Become a Google Analytics Rockstar

Google Analytics RockstarGoogle Analytics is one of the most powerful tools to get analytics from your website, blog and ecommerce site. However it isn’t enough just to have it, it’s important to understand how it works and in particular to monitor it periodically. That’s why we want to help you make the most from Google Analytics with three simple advanced segments and filters that will assist you in getting the best info about your website

If you don’t have a Google Analytics account or Google Analytics tracking code installed on your website, you can go here to learn how to easily set it up. Though it can take some time to learn, Google Analytics is rich information resources that can help you set and track business goals, create content that will speak to your target audiences and make more informed decisions about your Web presence.

3 Tips to Get The Most from Google Analytics:

Filtering Out Your Own Traffic

You can avoid inflating your own website traffic by filtering out your own IP Address, basically your location. That way if you are on your website constantly, it’s not going to inflate your numbers. Get your location’s IP address. Do this by going to www.google.com and doing a web search for “What is My IP”. Google will respond at the top with something like “Your public IP address is 123.45.678.90″. Copy down those numbers for a later step.

Google Analytics Mobile

Go to the “Admin” button in the top right of the orange header bar On the right column, click the drop down, and click on ‘create new view’. Name the filter something like “Main – Exclude Internal”, and set the time zone to the same time zone as your other profiles. Now in the right column you are in your new “view”. Below that in the right column go to Filters and click it. You should now see a red button for “+ New Filter” Click that. Name the new filter “Exclude My IP” or something like that, and change the drop down boxes to read in order “Exclude” “traffic from the IP addresses”.

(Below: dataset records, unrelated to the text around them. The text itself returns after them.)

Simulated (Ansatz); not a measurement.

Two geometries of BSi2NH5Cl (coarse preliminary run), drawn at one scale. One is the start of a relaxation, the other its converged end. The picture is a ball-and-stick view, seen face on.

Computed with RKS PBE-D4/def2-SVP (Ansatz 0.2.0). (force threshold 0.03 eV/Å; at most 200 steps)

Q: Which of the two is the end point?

Under those drop downs are 4 text boxes. Copy in the four numbers from your IP Address search into each box. IE 123 into the first, 45 into the second, etc. Congratulations. Your own hits on your website will no longer show up in this new profile in Google, so you look at how everyone else is using your site, without your office visits screwing with the numbers. If you have multiple locations grab those IP addresses and create other filters to block those as well.

Google Analytics Goals

Setting Up Goals

What are you trying to get people to do on your website? If you want them to contact you, then filling out the contact form is probably important. If you want them to just consume content, maybe hitting a certain number of pages on the site (to deliver more ads) is what you are looking to do?

Let’s say we want to track people who filled out our contact us form. When we look at our website, we look at the contact form and see that it’s a page named something like contact.html. Then if you submit the page you might get to a page named thanks.thml.

In your Google Analytics admin section, under your main profile, you should see “Goals”. Click on the “Create a Goal” button, then click on the “Custom” option and continue. Name the goal and leave the option button here as “Destination” and click next for the form field for “destination” you’ll put where you end up. Click Create Goal. You now have a goal. Something you can use to measure the success of so many other aspects of your website!

google-analytics

Mobile Devices Report

As the web goes more mobile, understanding the behavior of mobile visitors to your site becomes increasingly important. And as the search engines differentiate mobile and desktop algorithms, having good mobile search data can be the key to acquiring more users. Thankfully, Google Analytics makes it fairly straightforward to gather this data.

We recommend creating mobile analytics dashboards to easily track, analyze and share your mobile data. Typically, it is best to start with two dashboards – Mobile Traffic and Mobile v. Desktop. v. Tablet. The Mobile Traffic dashboard is designed to help you answer questions like: How many people are coming to our site via mobile? What keywords do mobile users use to find us? Do mobile users stick around? How does my mobile site convert mobile traffic (goals)?

Step 1: Create the following custom segments in Google Analytics: Mobile, Tablet & Desktop To do this, in the Custom Segments section, click “+Create New Segment” and call it “Mobile”. Click “Technology” and in the Device Category section, select “exactly matches” and enter “mobile” like below and save the segment: mobile traffic tracking Create another segment called “Tablet” and do the same but this time enter “exactly matches tablet”.

For the “Desktop” segment, change “exactly matches” to “does not match regex” and enter “mobile|tablet”. This filters out all mobile and tablet data.